If you’re applying to jobs using only a template-driven text-based resumé, you’ll have a harder time putting yourself ahead of the crowd.
Hiring managers receive dozens, sometimes hundreds of applications per day. They’ll quickly scan it to see whether you have the qualifications for the job. But putting a bit of creativity into your application may help you hold their attention longer and ultimately make you stand out from the crowd.
The goal of any application is to get an employer interested in interviewing you. While you may have the skills the role requires, what is it about you that really makes you stand out? Are you a talented developer, visually creative, good at visualizing data? Use your application to prove it.
Plain text applications, while good for providing a comprehensive overview of your work history, usually do little to actually showcase your skills and talent. They’re taken a back seat to unique, eye-catching application methods.
Hiring isn’t just based on skills or experience — more and more employers are looking for the right combination of creative thinking and cultural fit. And if your resumé doesn’t prove that you could be the right person for the job, it’ll most likely get lost among similar applications.
Think about what would make you stand out, and how you can tie your application into your desired role.
One tool that’s becoming more commonly employed is the video resumé. If you have a webcam, you can create one. It’s a great opportunity for employers to get a glimpse of what you’re all about before you meet them in an interview. Here’s a tip: Speak confidently and talk to the camera instead of reading off a piece of paper.

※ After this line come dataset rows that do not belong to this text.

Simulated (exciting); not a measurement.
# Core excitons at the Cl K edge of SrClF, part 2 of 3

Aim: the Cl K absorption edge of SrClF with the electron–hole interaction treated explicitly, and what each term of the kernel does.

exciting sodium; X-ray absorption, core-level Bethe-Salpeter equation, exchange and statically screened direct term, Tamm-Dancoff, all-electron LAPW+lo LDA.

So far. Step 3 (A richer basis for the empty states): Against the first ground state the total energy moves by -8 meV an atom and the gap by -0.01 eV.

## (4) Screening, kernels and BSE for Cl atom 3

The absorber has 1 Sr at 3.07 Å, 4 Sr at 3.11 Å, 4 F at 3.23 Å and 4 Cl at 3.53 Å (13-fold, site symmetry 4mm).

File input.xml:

Another option is a social media application. Whether you create a custom profile or presentation, you can use online networking tools to your advantage. As the focus of your application or as supplementary materials, they can prove to an employer how socially savvy you are.
Whatever you choose, putting a little ingenuity into your application can prove that you’re serious about the role and that you can bring creative thinking to the table.
Going by the age-old writing rule of “Show, don’t tell,” a plain-text resumé alone just doesn’t cut it anymore — choose an approach that will prove you’ve got the skills, experience, and talent they’re looking for to take the role to the next level.